How many times is too much? Having now played Chicago on nine occasions in the past four years, and having sold out a majority of those events, the Rolling Stones were greeted by a strange sight Wednesday night at Soldier Field: two upper decks devoid of a single fan. Yes, it appears that even living legends can overstay their welcome, particularly when the songs often remain the same and top tickets command prices upward of $450.
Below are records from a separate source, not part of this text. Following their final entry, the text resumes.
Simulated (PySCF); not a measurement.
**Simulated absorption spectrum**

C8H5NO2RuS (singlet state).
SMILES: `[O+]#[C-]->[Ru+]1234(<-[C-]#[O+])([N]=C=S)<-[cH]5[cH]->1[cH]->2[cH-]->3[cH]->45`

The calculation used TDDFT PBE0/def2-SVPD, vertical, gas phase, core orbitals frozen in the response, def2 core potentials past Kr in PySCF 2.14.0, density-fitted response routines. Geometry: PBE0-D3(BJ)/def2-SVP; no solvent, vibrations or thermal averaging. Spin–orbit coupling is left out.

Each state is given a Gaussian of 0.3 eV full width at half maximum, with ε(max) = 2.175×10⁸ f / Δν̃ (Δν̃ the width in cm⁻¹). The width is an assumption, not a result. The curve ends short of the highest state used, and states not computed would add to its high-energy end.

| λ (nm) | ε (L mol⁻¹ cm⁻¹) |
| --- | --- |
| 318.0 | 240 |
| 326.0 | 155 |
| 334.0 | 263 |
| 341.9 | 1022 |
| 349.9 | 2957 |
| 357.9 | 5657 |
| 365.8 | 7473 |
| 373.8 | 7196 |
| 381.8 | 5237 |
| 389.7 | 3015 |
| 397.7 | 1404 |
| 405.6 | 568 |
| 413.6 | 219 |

Not that the hand-numbing weather conditions, exacerbated by chilly lakefront winds, helped matters. Guitarist Ron Wood spent the first half of the 110-minute concert looking like a Popsicle, his face buried in a scarf. Both he and fellow strummer Keith Richards fetched an extra coat after passably running through a handful of opening tunes, including the live debut of “She Was Hot,” a boogie-based roll in the hay, and “Sway,” which dipped and glided in sync with vocalist Mick Jagger’s rubber-necking dance moves.
Despite admitting at one point that he couldn’t feel his feet, the body-fat-free Jagger proved the consummate front man, working every area of the 204-foot-wide stage and waving his arms as if he was a street fighter wielding a switchblade. The ageless wonder was the lone mobile Stone on an evening where his mates primarily stood still. Resembling campers chatting around a fire, Richards and Wood huddled in front of Charlie Watts’ drum kit, and struck hunched-over poses beside heat lamps.
As he demonstrated on “Sympathy for the Devil” and “Tumbling Dice,” the ratty-haired Richards can still occasionally inject surprising licks and fractured chords into familiar places, establishing give-and-take swagger that reduced the predictability of classic material without distorting its character. But command of the Stones’ instrumental engine has apparently been turned over to Watts, a veritable Rolex of a timekeeper whose off-beat rhythms and jazzy tempos kept the blood pumping.
The Stones finally hit stride after a hydraulic stage carried them to the opposite end of the venue. By the time flames preceded “Jumpin’ Jack Flash,” the group no longer needed the warm-up; it just should have happened earlier in the set.